Flexible beams tutorial
=======================

This tutorial briefly introduces two simple planar beams and how to work with them with utility functions.
The python source code of the beam tutorial can be found at:

   \ ``main/pythonDev/Examples/beamTutorial.py``\ 

The tutorial uses the GeometricallyExactBeam2D, which is a shear deformable Reissner-Timoshenko beam, and a thin cable ANCFCable2D, which represents a large deformation Bernoulli-Euler beam.

The model includes two highly flexible planar with length 2m, height 0.005m, width 0.01m, 
Young's modulus 1e9N/m\ :math:`^2`\  and density 2000kg/m\ :math:`^3`\ .
The shear deformable beam is rigidly attached to ground and the cable is rigidly attached to a moving ground.

We first import necessary libraries and set up a mbs. Note that utilities also include pi, sin, cos and sqrt.

.. code-block:: python

  import exudyn as exu
  from exudyn.utilities import *
  import numpy as np

  SC = exu.SystemContainer()
  mbs = SC.AddSystem()



We define a set of beam parameters, discretization and geometry for both beam models.

.. code-block:: python

  numberOfElements = 16
  L = 2                     # length of pendulum 
  E=2e11                    # steel
  rho=7800                  # elastomer
  h=0.005                   # height of rectangular beam element in m
  b=0.01                    # width of rectangular beam element in m
  A=b*h                     # cross sectional area of beam element in m^2
  I=b*h**3/12               # second moment of area of beam element in m^4
  nu = 0.3                  # Poisson's ratio
      
  EI = E*I
  EA = E*A
  rhoA = rho*A
  rhoI = rho*I
  ks = 10*(1+nu)/(12+11*nu) # shear correction factor
  G = E/(2*(1+nu))          # shear modulus
  GA = ks*G*A               # shear stiffness of beam

  g = [0,-9.81,0]           # gravity vector

  positionOfNode0 = [0,0,0] # 3D vector
  positionOfNode1 = [L,0,0] # 3D vector



Build geometrically exact 2D beam template (Timoshenko-Reissner), which includes all parameters
In order to create beams, we usually need to create 2D rigid body nodes, 
create beam elements, add constraints and loads.
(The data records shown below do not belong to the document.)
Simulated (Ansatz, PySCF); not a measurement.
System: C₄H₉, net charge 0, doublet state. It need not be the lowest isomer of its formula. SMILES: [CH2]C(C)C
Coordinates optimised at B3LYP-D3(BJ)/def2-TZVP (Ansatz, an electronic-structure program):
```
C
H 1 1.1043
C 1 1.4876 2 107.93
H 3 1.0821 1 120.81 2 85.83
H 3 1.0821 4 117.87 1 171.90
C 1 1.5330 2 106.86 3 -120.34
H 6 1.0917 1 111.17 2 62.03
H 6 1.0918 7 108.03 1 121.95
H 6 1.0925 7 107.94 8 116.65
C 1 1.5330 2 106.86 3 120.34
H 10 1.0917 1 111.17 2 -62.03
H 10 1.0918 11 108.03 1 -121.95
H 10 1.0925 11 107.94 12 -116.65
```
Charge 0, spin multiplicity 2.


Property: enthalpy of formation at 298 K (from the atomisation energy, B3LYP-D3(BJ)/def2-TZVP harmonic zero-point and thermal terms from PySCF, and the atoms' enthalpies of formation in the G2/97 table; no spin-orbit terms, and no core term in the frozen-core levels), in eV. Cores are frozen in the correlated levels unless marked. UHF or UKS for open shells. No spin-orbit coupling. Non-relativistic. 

However, there is a utility function \ ``GenerateStraightBeam(...)``\ , 
which conveniently does this for straight beams, including discretization, constraints and gravity.
First, we create a beam template, which includes all beam parameters (this could also be another beam type):

.. code-block:: python

  beamTemplate = Beam2D(nodeNumbers = [-1,-1], #added later
                        physicsMassPerLength=rhoA,
                        physicsCrossSectionInertia=rhoI,
                        physicsBendingStiffness=EI,
                        physicsAxialStiffness=EA,
                        physicsShearStiffness=GA,
                        physicsBendingDamping=0.02*EI,
                        visualization=VObjectBeamGeometricallyExact2D(drawHeight = h))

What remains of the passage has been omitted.